California ALJs Reject Utility Proposal for Pre-Pay Electric Meters with Remote Shutoff, Illustrating Important Role of Utility Consumer Advocates

On November 22, 2013, Administrative Law Judges (ALJs) for the California Public Utilities Commission (CAPUC) issued a Proposed Decision in a San Diego Gas & Electric (SDG&E) case rejecting the utility’s proposal to install pre-pay meters as a “pilot” project.

Utility service is typically provided as a credit transaction, in that customer pays after the service is provided.  From time to time proposals are made to reverse that and make poorer customers pay in advance, and pay more.  See Rethinking Pre Paid Utility Service: Customers at Risk.  SDG&E’s proposal, couched in benign terms that made it sound like a benefit to customers, would have allowed customers to “choose” to have a pre-pay meter after a shutoff or under threat of denial of essential service for nonpayment of old bills.   Once in the program, a customer’s electric service would simply be remotely shut off if the pre-paid money balance ran out.  The utility claimed this was good for consumers because by pre-paying, they: (1) could avoid paying a security deposit; (2) did not have to pay off debt owed for prior service to obtain service or reconnect after a shutoff; and (3) hypothetical energy savings due to assumed closer monitoring of usage as the prepaid amount is used up.  The ALJs in their Proposed Decision at page 51 described how customers would lose service under the utility proposal:

Operationally, as proposed by SDG&E, a participating customer would be disconnected if his or her Prepay account balance drops below zero, and if at least one of the following conditions is met: 1) the customer’s balance has been below zero for four consecutive days; or 2) the customer’s balance is at or below -$20.00. If at least one of the above conditions is met, a remote disconnection would be scheduled for the next business day during normal business hours.

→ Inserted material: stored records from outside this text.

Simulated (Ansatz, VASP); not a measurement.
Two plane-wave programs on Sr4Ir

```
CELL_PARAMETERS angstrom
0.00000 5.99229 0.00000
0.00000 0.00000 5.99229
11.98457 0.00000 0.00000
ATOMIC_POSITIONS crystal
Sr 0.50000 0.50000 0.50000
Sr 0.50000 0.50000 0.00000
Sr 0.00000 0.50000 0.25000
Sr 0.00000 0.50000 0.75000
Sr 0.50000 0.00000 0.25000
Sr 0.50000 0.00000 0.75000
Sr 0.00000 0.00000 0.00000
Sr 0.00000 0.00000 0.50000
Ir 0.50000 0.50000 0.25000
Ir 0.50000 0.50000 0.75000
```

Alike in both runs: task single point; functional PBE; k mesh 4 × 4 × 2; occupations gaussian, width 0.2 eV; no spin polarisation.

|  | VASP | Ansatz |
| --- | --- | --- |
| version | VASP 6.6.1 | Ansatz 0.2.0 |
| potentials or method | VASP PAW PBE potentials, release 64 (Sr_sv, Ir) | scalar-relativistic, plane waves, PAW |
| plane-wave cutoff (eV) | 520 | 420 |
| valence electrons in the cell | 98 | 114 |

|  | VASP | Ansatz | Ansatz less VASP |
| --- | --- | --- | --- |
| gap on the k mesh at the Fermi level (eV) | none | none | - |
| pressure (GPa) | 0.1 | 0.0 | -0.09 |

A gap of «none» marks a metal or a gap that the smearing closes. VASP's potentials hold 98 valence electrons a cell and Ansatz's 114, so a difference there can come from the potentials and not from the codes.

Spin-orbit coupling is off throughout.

The National Consumer Law Center (NCLC), The Utility Reform Network (TURN), the Center for Accessible Technology and the Greenlining Institute intervened in the case and jointly opposed the “pilot” project.   They argued the “pilot” would be illegal under California law because pre-pay customers would not receive the 15-day advance notice of a termination required by California statute; that service could be shut off during an investigation of a complaint disputing the amount of charges for the pre-paid service; that customers may not receive proper notice of available low-income discount rate programs prior to termination; and that customers might not knowingly waive these rights.

On that last point, we note that under New York law some “voluntary agreements” utility customers are required to make a condition of avoiding shutoff or obtaining utility service may be voidable even if they are “knowingly” made because they are not truly voluntary due to economic duress.  See Fourth Department Finds Payment Agreement Signed Under Duress After Water Service was Shut Off.

Customers with money to obtain regular service would be quite unlikely to sign up for the prepaid service. The ALJs noted an intervenor comment that the SDG&E’s proposed “‘prepay program’ is not designed for any customer who is not poor or cash-strapped.”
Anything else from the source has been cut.